[Bug middle-end/29756] SSE intrinsics hard to use without redundant temporaries appearing

2016-05-20 Thread jakub at gcc dot gnu.org
https://gcc.gnu.org/bugzilla/show_bug.cgi?id=29756

--- Comment #15 from Jakub Jelinek  ---
Author: jakub
Date: Fri May 20 11:55:58 2016
New Revision: 236505

URL: https://gcc.gnu.org/viewcvs?rev=236505=gcc=rev
Log:
PR tree-optimization/29756
gcc.dg/tree-ssa/vector-6.c: Add -Wno-psabi -w to dg-options.
Add -msse2 for x86 and -maltivec for powerpc.  Use scan-tree-dump-times
only on selected targets where V4SImode vectors are known to be
supported.

Modified:
trunk/gcc/testsuite/ChangeLog
trunk/gcc/testsuite/gcc.dg/tree-ssa/vector-6.c

[Bug middle-end/29756] SSE intrinsics hard to use without redundant temporaries appearing

2016-05-20 Thread rguenth at gcc dot gnu.org
https://gcc.gnu.org/bugzilla/show_bug.cgi?id=29756

--- Comment #14 from Richard Biener  ---
Author: rguenth
Date: Fri May 20 09:17:16 2016
New Revision: 236501

URL: https://gcc.gnu.org/viewcvs?rev=236501=gcc=rev
Log:
2016-05-20  Richard Guenther  

PR tree-optimization/29756
* tree.def (BIT_INSERT_EXPR): New tcc_expression tree code.
* expr.c (expand_expr_real_2): Handle BIT_INSERT_EXPR.
* fold-const.c (operand_equal_p): Likewise.
(fold_ternary_loc): Add constant folding of BIT_INSERT_EXPR.
* gimplify.c (gimplify_expr): Handle BIT_INSERT_EXPR.
* tree-inline.c (estimate_operator_cost): Likewise.
* tree-pretty-print.c (dump_generic_node): Likewise.
* tree-ssa-operands.c (get_expr_operands): Likewise.
* cfgexpand.c (expand_debug_expr): Likewise.
* gimple-pretty-print.c (dump_ternary_rhs): Likewise.
* gimple.c (get_gimple_rhs_num_ops): Handle BIT_INSERT_EXPR.
* tree-cfg.c (verify_gimple_assign_ternary): Verify BIT_INSERT_EXPR.

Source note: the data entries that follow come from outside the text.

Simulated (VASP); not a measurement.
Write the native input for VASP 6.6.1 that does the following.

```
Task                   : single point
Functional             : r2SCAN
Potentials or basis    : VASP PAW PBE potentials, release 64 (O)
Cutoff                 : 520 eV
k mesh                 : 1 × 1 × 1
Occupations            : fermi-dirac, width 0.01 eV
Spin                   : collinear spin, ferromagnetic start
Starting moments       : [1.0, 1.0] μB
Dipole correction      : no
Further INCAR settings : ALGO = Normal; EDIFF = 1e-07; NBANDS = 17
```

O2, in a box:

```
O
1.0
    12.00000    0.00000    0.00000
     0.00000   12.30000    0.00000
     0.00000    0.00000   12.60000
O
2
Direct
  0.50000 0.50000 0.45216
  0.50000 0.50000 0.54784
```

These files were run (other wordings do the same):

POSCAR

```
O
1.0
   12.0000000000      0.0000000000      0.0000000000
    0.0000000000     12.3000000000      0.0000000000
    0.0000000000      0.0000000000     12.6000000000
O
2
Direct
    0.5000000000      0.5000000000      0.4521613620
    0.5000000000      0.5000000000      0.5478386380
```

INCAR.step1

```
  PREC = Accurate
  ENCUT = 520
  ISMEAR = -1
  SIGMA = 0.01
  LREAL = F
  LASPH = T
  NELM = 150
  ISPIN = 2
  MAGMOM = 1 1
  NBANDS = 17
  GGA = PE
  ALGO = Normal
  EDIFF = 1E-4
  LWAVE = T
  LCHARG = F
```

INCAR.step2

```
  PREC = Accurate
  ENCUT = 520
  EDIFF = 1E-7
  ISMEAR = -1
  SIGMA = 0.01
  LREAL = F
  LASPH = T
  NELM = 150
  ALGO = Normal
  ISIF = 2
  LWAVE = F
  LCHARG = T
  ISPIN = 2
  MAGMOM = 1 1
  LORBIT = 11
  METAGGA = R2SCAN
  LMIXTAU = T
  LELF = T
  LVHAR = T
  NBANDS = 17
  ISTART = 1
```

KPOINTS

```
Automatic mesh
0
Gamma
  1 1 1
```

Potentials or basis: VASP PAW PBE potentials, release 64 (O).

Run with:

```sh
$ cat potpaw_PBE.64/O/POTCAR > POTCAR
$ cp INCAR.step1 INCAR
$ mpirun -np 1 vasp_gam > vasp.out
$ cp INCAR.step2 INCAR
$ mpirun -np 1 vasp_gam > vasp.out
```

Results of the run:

* tree-ssa.c (non_rewritable_lvalue_p): We can rewrite
vector inserts using BIT_FIELD_REF or MEM_REF on the lhs.
(execute_update_addresses_taken): Do it.

* gcc.dg/tree-ssa/vector-6.c: New testcase.

Added:
trunk/gcc/testsuite/gcc.dg/tree-ssa/vector-6.c
Modified:
trunk/gcc/ChangeLog
trunk/gcc/cfgexpand.c
trunk/gcc/expr.c
trunk/gcc/fold-const.c
trunk/gcc/gimple-pretty-print.c
trunk/gcc/gimple.c
trunk/gcc/gimplify.c
trunk/gcc/testsuite/ChangeLog
trunk/gcc/tree-cfg.c
trunk/gcc/tree-inline.c
trunk/gcc/tree-pretty-print.c
trunk/gcc/tree-ssa-operands.c
trunk/gcc/tree-ssa.c
trunk/gcc/tree.def

[Bug middle-end/29756] SSE intrinsics hard to use without redundant temporaries appearing

2016-05-19 Thread rguenther at suse dot de
https://gcc.gnu.org/bugzilla/show_bug.cgi?id=29756

--- Comment #13 from rguenther at suse dot de  ---
On Thu, 19 May 2016, jakub at gcc dot gnu.org wrote:

> https://gcc.gnu.org/bugzilla/show_bug.cgi?id=29756
> 
> --- Comment #12 from Jakub Jelinek  ---
> (In reply to Richard Biener from comment #11)
> 
> > Index: gcc/config/i386/i386.c
> > ===
> > --- gcc/config/i386/i386.c  (revision 236441)
> > +++ gcc/config/i386/i386.c  (working copy)
> ...
> > given the plethora of shuffling intrinsics this might be quite tedious
> > work...
> 
> The builtins aren't guaranteed to be usable directly, only the intrinsics are,
> so if we want to do the above, we should just kill those builtins instead and
> use __builtin_shuffle directly in the headers (plus of course each time verify
> that we get the corresponding or better insn sequence).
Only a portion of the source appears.